Regarding this 'Because of BTC's non-programmability, there are currently no BTC over-collateralized stablecoin projects,' I also asked @0x_Todd, but I'm also curious about what friends on Twitter think.
I recommend friends interested in stablecoins to listen to this episode of the @day1globalpod podcast. Teacher @0x_Todd has a very clear classification of stablecoins: USDT (65% market share), USDC (25% market share), and others (10% market share).
As for the "others" that everyone is concerned about, which are the stablecoins that can generate "excess returns": USDe @ethena_labs' returns come from stETH + Short Perp funding rates (essentially a Delta Neutral strategy). USDf @DWFLabs' returns come from its own MM business, including CEX funding rate advantages, various arbitrage strategies, etc. Essentially, they are stablecoin investment projects packaged in tokenized form.

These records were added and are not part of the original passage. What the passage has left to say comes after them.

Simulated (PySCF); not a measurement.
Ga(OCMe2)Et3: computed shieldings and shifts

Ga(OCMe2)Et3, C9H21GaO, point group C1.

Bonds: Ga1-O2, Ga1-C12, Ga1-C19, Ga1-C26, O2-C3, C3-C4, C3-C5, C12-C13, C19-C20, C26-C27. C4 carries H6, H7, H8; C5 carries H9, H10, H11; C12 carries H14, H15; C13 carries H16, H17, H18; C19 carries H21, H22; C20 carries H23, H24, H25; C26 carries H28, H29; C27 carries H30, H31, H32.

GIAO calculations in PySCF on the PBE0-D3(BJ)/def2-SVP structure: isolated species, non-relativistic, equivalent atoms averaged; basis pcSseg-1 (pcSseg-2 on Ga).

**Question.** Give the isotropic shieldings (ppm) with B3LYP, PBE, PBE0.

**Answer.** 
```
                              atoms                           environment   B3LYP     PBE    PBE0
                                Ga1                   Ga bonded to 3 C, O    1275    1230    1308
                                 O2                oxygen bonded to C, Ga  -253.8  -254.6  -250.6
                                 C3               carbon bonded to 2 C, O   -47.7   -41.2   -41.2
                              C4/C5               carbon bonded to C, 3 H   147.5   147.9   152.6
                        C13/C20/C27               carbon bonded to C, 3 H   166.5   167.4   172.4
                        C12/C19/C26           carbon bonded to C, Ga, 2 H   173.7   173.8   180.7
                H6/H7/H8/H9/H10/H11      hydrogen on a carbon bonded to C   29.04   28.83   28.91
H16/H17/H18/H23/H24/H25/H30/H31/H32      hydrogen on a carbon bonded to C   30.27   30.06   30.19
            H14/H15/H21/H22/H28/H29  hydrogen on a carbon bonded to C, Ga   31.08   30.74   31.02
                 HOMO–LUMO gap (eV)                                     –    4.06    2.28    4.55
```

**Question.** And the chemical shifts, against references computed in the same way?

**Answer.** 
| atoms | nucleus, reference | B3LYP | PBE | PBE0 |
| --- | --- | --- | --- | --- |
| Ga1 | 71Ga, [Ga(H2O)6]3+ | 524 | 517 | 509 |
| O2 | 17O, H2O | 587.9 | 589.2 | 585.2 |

The discussion on RWA tokenized stablecoins in the interview is also very interesting. The conclusion is: T-Bill is still the most reliable underlying asset, bar none. The so-called real estate on-chain (even farmland) is currently just for fun.
Due to BTC's non-programmability, there is currently no BTC over-collateralized stablecoin project. So, if there are programmable BTC assets (such as zBTC @ApolloByZeus, FragBTC @fragmetric) with organic yield sources, could they also generate new stablecoin projects (brainstorming)?